Thu, 10/07/2014 - 12:47
The great switch out of mid-cap into large-cap equities has left many UK domestic stocks attractively priced, according to Steve Davies (pictired), co-manager of the Jupiter UK Growth Fund and manager of the Jupiter Undervalued Assets Fund, with UK banks looking the most contrarian trade…
It was perhaps inevitable that many investors at the start of 2014 would question whether the strong gains for mid-cap stocks, and UK domestic equities in particular, had run its course. The FTSE 250 Index, after all, had risen 28.8% in 2013 compared to a gain of 14.4% for the FTSE 100 Index. The market view at the time was that UK domestic stocks had become pricey and were trading at far too high a premium to the rest of the market. There was also concern that the Bank of England would likely raise interest rates in 2014 for the first time in over five years, posing a threat to the disposable income of the UK consumer.
While we believed shares in many of the UK domestic companies we owned still had room to appreciate, we thought some kind of correction might be due. We consolidated our gains and decided to keep our powder dry by raising the proportion of our Fund we held in cash.
Six months later, and the rotation into large-cap stocks has dramatically narrowed the appeal of these companies relative to the mid-cap sector – the valuation gap in other words has narrowed considerably. Mid-cap stocks, meanwhile, have continued to benefit from the resilience of the UK economy with earnings forecasts being revised upwards in a number of cases. By contrast, many of the international companies that make up the FTSE 100 have been lowering their earnings outlooks as a rise in sterling against the world’s major currencies hits exports and the ongoing emerging markets slowdown crimps revenues.

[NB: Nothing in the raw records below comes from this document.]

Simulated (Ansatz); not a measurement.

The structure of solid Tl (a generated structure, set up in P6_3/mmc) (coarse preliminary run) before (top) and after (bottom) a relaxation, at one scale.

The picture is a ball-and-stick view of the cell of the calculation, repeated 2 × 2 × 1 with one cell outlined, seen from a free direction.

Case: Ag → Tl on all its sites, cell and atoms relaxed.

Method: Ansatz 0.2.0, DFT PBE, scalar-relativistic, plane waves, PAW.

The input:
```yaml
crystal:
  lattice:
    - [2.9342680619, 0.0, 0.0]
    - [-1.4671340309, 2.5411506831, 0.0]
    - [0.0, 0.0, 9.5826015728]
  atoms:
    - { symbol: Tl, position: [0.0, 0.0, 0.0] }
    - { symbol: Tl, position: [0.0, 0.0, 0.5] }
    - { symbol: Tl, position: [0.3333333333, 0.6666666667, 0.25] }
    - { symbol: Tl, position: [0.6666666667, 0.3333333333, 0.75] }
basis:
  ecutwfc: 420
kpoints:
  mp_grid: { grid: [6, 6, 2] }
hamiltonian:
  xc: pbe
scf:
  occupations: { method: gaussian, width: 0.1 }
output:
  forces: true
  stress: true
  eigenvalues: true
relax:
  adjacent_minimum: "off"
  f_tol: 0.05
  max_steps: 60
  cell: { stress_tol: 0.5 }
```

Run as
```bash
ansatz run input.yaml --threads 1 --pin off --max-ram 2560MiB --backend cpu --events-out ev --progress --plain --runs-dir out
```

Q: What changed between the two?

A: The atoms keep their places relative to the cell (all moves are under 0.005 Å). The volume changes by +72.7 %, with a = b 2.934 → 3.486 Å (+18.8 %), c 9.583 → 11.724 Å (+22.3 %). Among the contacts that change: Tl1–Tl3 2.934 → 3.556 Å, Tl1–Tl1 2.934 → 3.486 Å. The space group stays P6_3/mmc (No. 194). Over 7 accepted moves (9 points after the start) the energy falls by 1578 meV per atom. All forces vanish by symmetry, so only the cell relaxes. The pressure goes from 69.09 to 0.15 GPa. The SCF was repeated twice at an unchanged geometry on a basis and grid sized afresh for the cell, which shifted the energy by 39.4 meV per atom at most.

Looking at the stocks we currently own in the Jupiter UK Growth Fund, we believe many of the UK domestic companies we hold now look extremely undervalued. Back in February, we calculated that the average upside to our target prices for the stocks in the Fund was much closer to 20% but this is now in excess of 40% (on a two-year timeframe). As a result, we have been adding to existing holdings such as Dixons, Inchcape and Thomas Cook. Good stock selection remains key when seeking to deliver good investment returns from a strong UK recovery and we continue to avoid sectors like food retailing where structural challenges persist and earnings forecasts still look too high to us.
UK banks remain the most obvious contrarian trade in the UK market in our view, with several still trading below their book value. Margins have improved as the cost of securing deposits has fallen, while impairments continue to drop as economic conditions improve. The banks themselves continue to focus on driving down costs through various self-help initiatives, while the sector should also benefit when interest rates do start to pick up. In terms of capital, the Bank of England’s Financial Policy Committee recently noted that there had been “a material improvement in the capital adequacy of the UK banking system”. The banks still have to pass the Prudential Regulation Authority’s Stress Test towards the end of this year, so further patience may be required, but we think we are getting closer to the time when banks can pay out a greater proportion of their earnings as dividends to shareholders.
Our cash position now stands at around 5% of our total Fund, down from 10% earlier in the year. With so much of our current portfolio attractively valued in our view, there has been little incentive to participate in the many initial public offerings (IPOs) that have come to market, often at what we think were heady valuations. That said, we have recently participated in the TSB and Zoopla IPOs.
Looking at the broader investment climate, the timing of the Bank of England’s first interest rate rise since July 2007 continues to preoccupy markets. For us, though, interest rate risk is less of a worry than it has been, particularly as the rate of increase seems very likely to be slow and gradual. We think that from the banks’ point of view, the amount they are having to pay people to secure deposits are coming down because there is less competition and they have reasonably well-balanced funding profiles. In our view they can afford therefore to charge less on their mortgages and still make the same profit margin. The base rate may go up but it is also important to think about the spread the banks make over and above that base rate. If that spread is coming down while the base rate is going up, the net amount that people are paying on their mortgage may not actually change that much.
On top of this, employment levels continue to rise dramatically and, in our view, surveys from the likes of Vocalink and the ASDA Income Tracker now show that wages have been growing faster than inflation for around 9 months now, in contrast to the official earnings data from National Statistics. So, most households should be well-placed to cope with a modest rise in mortgage payments.
With a referendum on independence in Scotland due in September and a general election in May 2015, political risk has undoubtedly moved higher up the agenda. The latest opinion polls continue to suggest the Scottish people will reject a break-up of the union as they have done since the start of the independence debate. There is arguably more uncertainty over the outcome of next year’s election, with a hung parliament, in our view, very much a possibility and potentially a second election called to obtain a more definitive outcome. In the meantime, though, positive momentum in the UK economy should continue to offer a favourable climate for those UK companies that depend on a healthy domestic economy for their earnings.